Hayden Tompkins said...

Our lives, Kip, are based on our beliefs. Is it possible that you hold a belief that you don't deserve money unless you are 'working' for it?

I know that's actually true for me, especially since I feel that people don't deserve money unless they do 'real' work to earn it.

Selling insurance may not be 'real' work to you in the same way that life coaching was not 'real' work for me.

Additionally, you may be running into class issues? I never thought about the difference that class issues have on a career trajectory but my class has definitely and concretely shaped my work ethic.

The article I read http://thegloss.com/career/social-class-in-the-office/ was highly illuminating and I recommend that you read it. Their audience is 20-something females but I believe it is well worth the read.

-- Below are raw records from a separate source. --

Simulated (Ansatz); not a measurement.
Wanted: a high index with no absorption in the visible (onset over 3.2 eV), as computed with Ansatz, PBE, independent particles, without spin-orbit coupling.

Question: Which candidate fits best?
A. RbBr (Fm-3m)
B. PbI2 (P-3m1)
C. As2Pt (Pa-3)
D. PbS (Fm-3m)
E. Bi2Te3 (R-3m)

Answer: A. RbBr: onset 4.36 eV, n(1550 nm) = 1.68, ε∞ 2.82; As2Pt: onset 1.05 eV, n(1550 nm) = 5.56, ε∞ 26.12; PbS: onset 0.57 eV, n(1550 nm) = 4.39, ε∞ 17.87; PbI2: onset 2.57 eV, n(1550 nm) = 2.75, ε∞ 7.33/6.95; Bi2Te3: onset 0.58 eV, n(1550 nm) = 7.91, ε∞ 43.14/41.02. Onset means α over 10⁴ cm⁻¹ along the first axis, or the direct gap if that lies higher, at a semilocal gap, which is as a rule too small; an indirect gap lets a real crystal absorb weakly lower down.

He also writes about blue-collar people’s incredible discomfort with networking. One interviewee actually became nauseated at a seminar on how to network, feeling that it was just a class on how to be fake and dishonest. (I was once taken aback when some people from an organization I worked for ended up eating lunch with some competitors, and I thought that afterwards we’d exchange some competitive banter among ourselves: our team is better than their team, that kind of thing. Instead, I was part of an email chain about who should send the first thank-you email and how many of us should do so). Blue-collar people do network, of course, but the style tends to be more direct, and stays at work: “It’s colleagues asking colleagues; nobody crosses any peer lines to hunt down opportunities. Among the working class, there is a belief — a naive one, some say — that you should make it in this world on merit alone.”